Think about this: a process for converting sound into x-rays but not involving 
hydrogen or sonoluminescence….

The conference papers from ICCM/20-Sendai includes an important but overlooked 
paper
“Developing Phonon–Nuclear Coupling Experiments with Vibrating Plates and 
Radiation Detectors”
Florian Metzler, Peter Hagelstein and Siyuan Lu

This was available on the LENR-CANR site but for some reason a proper URL 
citation cannot be found. Also, apparently it has been
updated with further work recently. 

Abstract
Excess heat has been reported in cold fusion experiments since 1989; however, 
there is at present no accepted explanation for what
mechanisms are involved. Over the past decades a general theory has been 
developed which seems applicable to excess heat and
other anomalies systematically; but in this case we do not yet have unambiguous 
experimental support for the phonon–nuclear
coupling and enhanced up-conversion and down-conversion mechanism. This has 
motivated experimental studies with which we
hope to develop relevant experimental results from which clear tests of theory 
can be made. A facility has been developed with
which we are able to induce vibrations in metal plates from about 10 kHz up to 
about 10 MHz and then measure the relative
displacement. With a high-power piezo transducer we have driven a steel plate 
at 2.23 MHz to produce a vibrational power of 100W
We are able to detect X-rays… END.

In short they put in sound waves which produce x-rays by upconversion. This 
seems to be related to the Mossbauer effect.

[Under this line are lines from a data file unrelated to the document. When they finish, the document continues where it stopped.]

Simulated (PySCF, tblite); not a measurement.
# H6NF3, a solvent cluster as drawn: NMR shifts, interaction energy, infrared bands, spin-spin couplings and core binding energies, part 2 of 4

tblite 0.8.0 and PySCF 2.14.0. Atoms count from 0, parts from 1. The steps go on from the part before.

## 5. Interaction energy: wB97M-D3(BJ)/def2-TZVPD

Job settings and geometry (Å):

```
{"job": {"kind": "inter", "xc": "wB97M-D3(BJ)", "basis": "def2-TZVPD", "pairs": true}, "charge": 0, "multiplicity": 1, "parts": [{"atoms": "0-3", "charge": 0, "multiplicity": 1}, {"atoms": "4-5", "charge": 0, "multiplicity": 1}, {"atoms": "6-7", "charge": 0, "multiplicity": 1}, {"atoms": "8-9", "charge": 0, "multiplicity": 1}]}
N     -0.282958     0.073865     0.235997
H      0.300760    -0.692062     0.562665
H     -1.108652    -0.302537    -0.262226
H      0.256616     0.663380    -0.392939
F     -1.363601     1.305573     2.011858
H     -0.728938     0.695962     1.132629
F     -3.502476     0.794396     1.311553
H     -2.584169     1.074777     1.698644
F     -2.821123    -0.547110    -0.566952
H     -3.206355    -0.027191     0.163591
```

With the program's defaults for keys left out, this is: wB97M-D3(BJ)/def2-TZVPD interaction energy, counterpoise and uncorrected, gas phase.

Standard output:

No indication is provided of the power ratio in vs out but anytime upconversion 
is claimed, there is a potential avenue for gain unless
there is a corresponding downconversion to balance the books. 

One variation which I would like to see is to irradiate iron (57Fe) with both 
ultrasound and RF at the first sideband absorption line at 34 MHz

The is a surprising history in alternative energy of anomalous energy coming 
from iron. 

With MIT/Hagelstein on the case, answers may be forthcoming.